Ethnic Minorities and the Media: Changing Cultural Boundaries

Ethnic Minorities and the Media: Changing Cultural Boundaries

Ethnic Minorities and the Media: Changing Cultural Boundaries

Ethnic Minorities and the Media: Changing Cultural Boundaries

Synopsis

There are few media issues more pressing, or potentially more consequential, than the representation of ethnic minorities. This authoritative text therefore brings together leading international researchers who have examined some of the latest processes of change (and continuity) informing the field of ethnic minorities and the media. Numerous studies of 'race', racism and the mass media have been conducted over the past. However, both the media landscape and the cultural field of ethnic minorities are fast changing, and this book addresses the recent developments which have threatened to out space our ability to map, understand and intervene in processes of change. Presented in an accessible style, this book provides the reader with and overview of the very latest research findings and informed discussion. It opens with an introductory essay which maps recent approaches to the field, followed by substantive chapters which are structured thematically to address key processes of change such as media representations, media production, and cultures of identity.

Excerpt

Simon Cottle’s edited collection Ethnic Minorities and the Media: Changing Cultural Boundaries constitutes an incisive intervention into a number of controversial debates about media representations of ‘race’ and ethnicity in societies such as those in Europe and North America. Each of the eleven contributors engages with a key aspect of these debates from a new vantage point, showing how the cultural boundaries of identity formation may be discerned precisely as they are imposed, transformed and contested across the mediasphere. As the editor makes apparent from the outset, the media engender an array of crucial sites whereby the cultural dynamics of racial and ethnic discrimination (frequently characterized as an ‘us’ versus ‘them’ opposition) are being actively invoked in hegemonic terms. At the same time, however, he points out that these same spaces also can be used to affirm social and cultural diversity and, as such, help to create the conditions for the articulation of resistance to these forms of discrimination. It is this shared concern to examine afresh the fluidly contingent forces of cultural power being played out in media discourses, institutions and audiences which lies at the heart of this timely and sophisticated collection.

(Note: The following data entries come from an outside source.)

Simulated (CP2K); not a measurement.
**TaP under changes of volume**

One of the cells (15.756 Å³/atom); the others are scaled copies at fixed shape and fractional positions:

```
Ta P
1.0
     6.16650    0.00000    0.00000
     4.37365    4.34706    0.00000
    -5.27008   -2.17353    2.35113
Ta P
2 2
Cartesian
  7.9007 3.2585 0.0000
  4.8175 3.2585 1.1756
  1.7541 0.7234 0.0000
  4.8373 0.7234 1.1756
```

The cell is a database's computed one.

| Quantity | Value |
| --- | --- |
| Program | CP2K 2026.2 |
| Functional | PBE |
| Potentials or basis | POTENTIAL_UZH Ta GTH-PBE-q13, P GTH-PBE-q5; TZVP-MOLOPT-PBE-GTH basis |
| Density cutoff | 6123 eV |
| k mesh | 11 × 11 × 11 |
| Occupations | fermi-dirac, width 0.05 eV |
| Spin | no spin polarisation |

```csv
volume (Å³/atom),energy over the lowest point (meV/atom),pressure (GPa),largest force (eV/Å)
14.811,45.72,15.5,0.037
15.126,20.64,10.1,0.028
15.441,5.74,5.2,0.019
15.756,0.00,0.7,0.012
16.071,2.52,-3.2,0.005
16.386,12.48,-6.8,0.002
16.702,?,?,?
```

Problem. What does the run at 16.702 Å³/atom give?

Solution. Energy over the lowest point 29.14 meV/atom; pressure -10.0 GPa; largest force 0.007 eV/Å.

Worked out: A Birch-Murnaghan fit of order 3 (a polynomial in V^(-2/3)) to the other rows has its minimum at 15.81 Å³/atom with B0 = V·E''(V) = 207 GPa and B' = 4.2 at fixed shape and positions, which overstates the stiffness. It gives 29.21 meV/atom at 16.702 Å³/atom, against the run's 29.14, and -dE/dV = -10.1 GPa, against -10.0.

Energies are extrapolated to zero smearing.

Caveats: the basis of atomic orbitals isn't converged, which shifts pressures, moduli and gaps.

The Issues in Cultural and Media Studies series aims to facilitate a diverse range of critical investigations into pressing questions considered to be central to current thinking and research. In light of the remarkable speed at which the conceptual agendas of cultural and media studies are changing, the authors are committed to contributing to what is an ongoing process of re-evaluation and critique. Each of the books is intended to provide a lively, innovative and comprehensive introduction to a specific topical issue from a unique perspective. The reader is offered a thorough grounding in the most . . .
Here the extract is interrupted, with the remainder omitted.